Opinion
‘Ties are cut like an umbilical cord’: What I wish I’d known before my year 12 exams
Daniel Cash
ContributorWhat if my pen runs out of ink? What if my back-up pen breaks? What if I lose my last-resort pen?
These were the three most pressing questions on my mind exactly 12 months ago, on the morning of my first VCE exam.
It was English – a three-hour-long behemoth I had spent months studying for – and I couldn’t help but feel the enormity of what was tied to my performance in that examination hall. My reputation, my future, and my university prospects were all on the line – at least that’s what I believed at the time. I was determined that my pens would not be responsible for my downfall.

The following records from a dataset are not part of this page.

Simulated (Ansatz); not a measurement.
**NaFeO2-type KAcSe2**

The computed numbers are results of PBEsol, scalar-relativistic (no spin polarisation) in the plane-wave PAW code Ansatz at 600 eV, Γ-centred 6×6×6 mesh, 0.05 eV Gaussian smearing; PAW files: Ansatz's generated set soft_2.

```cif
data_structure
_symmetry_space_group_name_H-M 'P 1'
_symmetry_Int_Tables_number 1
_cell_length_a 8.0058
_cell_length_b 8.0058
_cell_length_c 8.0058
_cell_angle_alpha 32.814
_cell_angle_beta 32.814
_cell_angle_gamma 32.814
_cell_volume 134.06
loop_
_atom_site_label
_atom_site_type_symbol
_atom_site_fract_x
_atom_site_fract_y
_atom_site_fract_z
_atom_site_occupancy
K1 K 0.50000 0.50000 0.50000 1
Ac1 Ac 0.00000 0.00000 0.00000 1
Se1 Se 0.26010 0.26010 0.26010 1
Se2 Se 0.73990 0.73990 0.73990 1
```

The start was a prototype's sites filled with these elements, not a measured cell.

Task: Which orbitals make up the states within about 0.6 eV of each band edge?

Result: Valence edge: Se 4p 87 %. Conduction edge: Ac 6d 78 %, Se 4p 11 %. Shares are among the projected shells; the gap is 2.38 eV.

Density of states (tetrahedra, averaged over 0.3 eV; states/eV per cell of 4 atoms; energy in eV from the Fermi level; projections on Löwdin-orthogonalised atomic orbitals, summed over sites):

There is now some space between that deeply stressed-out year 12 version of me and present-day me. I wish I could go back in time and give the younger version some advice. First, I’d say that the upcoming history essay would be on Louis XVI, and perhaps more importantly, I’d point out that while an ATAR score matters, what matters most is how you perceive it.
Let me explain. Like most kids who are planning to attend university, I grew up hearing two theories about the Australian Tertiary Admissions Rank (your overall education “score”): the first was that your ATAR means nothing. The second was that it means everything.
As a high school student caught up in the impending ranking of my smarts – slightly dystopian, now that I think about it – it was difficult to see how ATARs could be anything but the be-all and end-all of my future. Why else would schools be measured by their students’ scores if they were not the single most important thing a year 12 student works towards? At the other end of the spectrum, a year out of school and with the VCE a thing of my past, it’s easy to see how ATARs might be perceived as meaningless.
Which is it, then? Should students cramming for exams throw their textbooks away or intensify their efforts?
As a recent product of the system, I can tell you this: yes, your ATAR matters, but not as much as you might be thinking at this moment.
A month after my exams, I spent a week in The Age newsroom. During that time, I made a TikTok asking Melburnians on the street, each of different ages and practising different professions, what their ATAR had been, and how their scores had affected them. One woman, who scored a respectable (but not A+) score of 80, is now a Supreme Court judge.
In the comment section, people shared stories that further confirmed what I know now, but wish I had known on that morning 12 months ago. “85 and it cost me a menty b [mental breakdown],” one person wrote. “Whatever ATAR you get, you’re still gonna have to work,” another said.
At worst, a poor ATAR is a set-back, not a disqualifier. For people whose scores allow them to get into the university and into a course of their choosing, great. For those whose are too low, you can apply yourself in the first year of a different course and transfer in the second (which is becoming increasingly common). And if you aren’t interested in university, it really is irrelevant.
This is what I mean when I say what matters most is how you perceive your score. Why? Because, while the VCE system is overwhelming when you’re in it, ties are cut like an umbilical cord once your final exam ends. The process finishes abruptly. No more catching the 8.27am tram for first period, no more coming home at 3.45pm to start homework by 5pm. No more fixation on a single, numerical goal. Therefore, those who allow the ATAR to dominate their thinking struggle when school finishes, whereas those who maintain a sense of what is important – family, friendships, hobbies, health – tend to succeed.
It can be a tough balance to strike, sure, especially when you’re in the thick of it. I remember coming home last year after a poor result and informing my mother that Paul Keating had dropped out of school, and that maybe I would, too. I also remember feeling, a month later, that I surely deserved a knighthood, or at the least an Order of Australia, after I aced an essay.
If you can successfully ride the emotional roller coaster of the exam period and view the ATAR for what it is – significant, yes, but not the end of the world – you’ll get through your final year of school to find yourself smiling at the other end. At least that’s what I’d want to tell year 12 me if I could.
Daniel Cash is a law student at ANU.